Making Progress

Foam work and time line labels ate the productive hours today. Only three elements and a little glue required to be ready for painting now. What a relief it will be to have that project complete. The elements remaining are the cloak attachments and the sword and shield, principle pieces for which are now all cut. I am way behind on build videos and going to devote some time to trying to finish one tonight.

I had a question about the time line I’ve been making and I guess I have not explained the project very well so far. A time line is a pretty indispensable teaching tool and pretty much every classroom needs one. In the past I have bodged up something similar, but without as much detail or orderliness as this new one. Typically a class room time line is used to order a small portion of events around a specific topic like the ‘Gold Rush’ or ‘Ancient Rome’. I have always found such time lines inadequate, they don’t have room for broader consequences or causes and they rarely give a contextual relationship to the students lifetime. This project is an attempt to create a timeline that includes at the start a whole bunch of critical events and dates as well as the lifetimes of a great number of famous historical figures.

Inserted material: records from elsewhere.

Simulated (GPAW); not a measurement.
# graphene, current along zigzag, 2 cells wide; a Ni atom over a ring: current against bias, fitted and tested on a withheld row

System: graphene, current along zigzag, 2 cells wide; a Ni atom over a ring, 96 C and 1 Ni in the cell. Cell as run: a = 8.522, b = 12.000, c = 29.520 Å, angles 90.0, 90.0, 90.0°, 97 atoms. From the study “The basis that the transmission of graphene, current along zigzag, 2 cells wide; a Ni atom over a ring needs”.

My time line will be 14m long and will stretch across the whole wall above my whiteboard and around the corner slightly at each end. It will use a log scaling to allow inclusion of the big bang at the left end and one hundred years in the future at the right. It will have 1m for this year, to the left and right of this year 1m for ten years in the past and future. Beyond them another meter to the left and right for the 100 years before and beyond that. After that it extends only left each meter a length of time ten times the previous. Most of the final meter is unnecessary as the Big bang will be right at the right edge of that frame but it wont fit otherwise.

Today I added another twenty or so name and event labels and then began the odious task of transferring all I’ve made so far into Indesign as Illustrator was beginning to have serious difficulty with the file size.

 

 

 

One thought on “Making Progress

  1. The question for me is how do you get kids to understand the whole concept of time in relation to themselves. We are all good at understanding events that are personal to us, part of our own life story but outside of that it is a difficult concept to grasp. As someone who studied history at university I was recently shocked to realise that World War 2 ended only 8 years before I was born, even though I knew the dates I hadn’t realised what they actually meant. Eight years seems a short space of time for our culture to deal with the aftermath of Hiroshima and Nagasaki, of Auschwitz and the holocaust, the death of 60 million people, possibly as many as 80 million in the conflict. As I grew up it always seemed very long ago, somehow not relevant to the here and now. Perhaps seeing history through the eyes of children living through it might make it real.